Ford made $2.6 billion in the second quarter, and through July its light-vehicle sales were up 22.9%.

“As long as we continue making profits, everybody will benefit,” Mark Fields, Ford executive vice president and president-Americas, tells reporters when asked if the UAW profit-sharing plan will be revived.

In his speech at MBS, Fields says Ford is on track to bring about 1,975 jobs — many from outside the U.S. — back to Ford workers between 2008 and 2012, or 25% more than it committed to in its 2007 UAW contract.

So far, 1,340 jobs formerly held by suppliers have been shifted to 24 Ford U.S. facilities, and another 635 will revert to nine Ford plants within the next few years, he says. Among them: Battery manufacturing technology from Mexico to Rawsonville, MI, and front-drive transaxle manufacturing from Japan to Sterling Heights, MI.

Ford also will shift some work to its Sharonville, OH, transmission plant; Chicago stamping operation; Wayne, MI, assembly plant and a second Sterling Heights components facility.

Fields makes a case for a U.S. manufacturing renaissance, calling for greater collaboration between OEMs, unions, suppliers, government and others.

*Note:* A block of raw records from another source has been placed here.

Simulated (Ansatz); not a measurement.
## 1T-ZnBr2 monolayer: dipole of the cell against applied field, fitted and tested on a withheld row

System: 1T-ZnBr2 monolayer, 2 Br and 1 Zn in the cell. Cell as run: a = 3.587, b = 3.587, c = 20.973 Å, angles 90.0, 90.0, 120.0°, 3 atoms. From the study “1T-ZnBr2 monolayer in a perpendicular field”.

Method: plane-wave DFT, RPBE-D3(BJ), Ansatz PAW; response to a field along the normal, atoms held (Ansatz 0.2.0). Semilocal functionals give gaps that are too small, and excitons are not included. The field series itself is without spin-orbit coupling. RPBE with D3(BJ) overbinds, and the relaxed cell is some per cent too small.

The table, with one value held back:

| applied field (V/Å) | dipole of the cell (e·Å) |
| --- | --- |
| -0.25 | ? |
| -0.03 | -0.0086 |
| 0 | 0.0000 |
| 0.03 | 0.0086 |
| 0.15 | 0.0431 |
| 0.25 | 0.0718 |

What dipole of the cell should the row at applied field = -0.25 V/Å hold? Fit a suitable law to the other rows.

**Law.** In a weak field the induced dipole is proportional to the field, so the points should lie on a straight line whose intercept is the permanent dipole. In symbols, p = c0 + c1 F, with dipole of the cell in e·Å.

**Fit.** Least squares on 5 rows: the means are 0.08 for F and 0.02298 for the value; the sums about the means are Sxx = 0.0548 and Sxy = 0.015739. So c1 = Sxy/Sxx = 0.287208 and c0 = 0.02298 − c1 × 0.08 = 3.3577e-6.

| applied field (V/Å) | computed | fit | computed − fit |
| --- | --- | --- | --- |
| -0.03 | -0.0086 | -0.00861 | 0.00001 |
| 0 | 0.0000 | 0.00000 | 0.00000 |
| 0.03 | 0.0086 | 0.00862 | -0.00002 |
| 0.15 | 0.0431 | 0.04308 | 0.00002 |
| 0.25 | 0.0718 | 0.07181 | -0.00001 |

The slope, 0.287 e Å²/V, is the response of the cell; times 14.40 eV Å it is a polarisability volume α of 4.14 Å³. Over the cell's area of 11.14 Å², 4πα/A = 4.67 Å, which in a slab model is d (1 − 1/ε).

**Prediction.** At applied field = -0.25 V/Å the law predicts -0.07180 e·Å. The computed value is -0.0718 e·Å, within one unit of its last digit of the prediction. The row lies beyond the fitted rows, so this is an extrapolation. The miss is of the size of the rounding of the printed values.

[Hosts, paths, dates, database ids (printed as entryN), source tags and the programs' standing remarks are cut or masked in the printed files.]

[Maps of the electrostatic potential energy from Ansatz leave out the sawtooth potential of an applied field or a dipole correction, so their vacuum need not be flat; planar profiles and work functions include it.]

“No economy anywhere in the world since the industrial revolution has been strong without a strong manufacturing base,” he says.

Underscoring the world vehicle population will double to 2 billion over the next 20 years while demand for fuel will rise 45%, Fields says U.S. auto makers can help the nation retain a strong manufacturing base by meeting “the three critical issues shaping the globe: the economy, energy and the environment.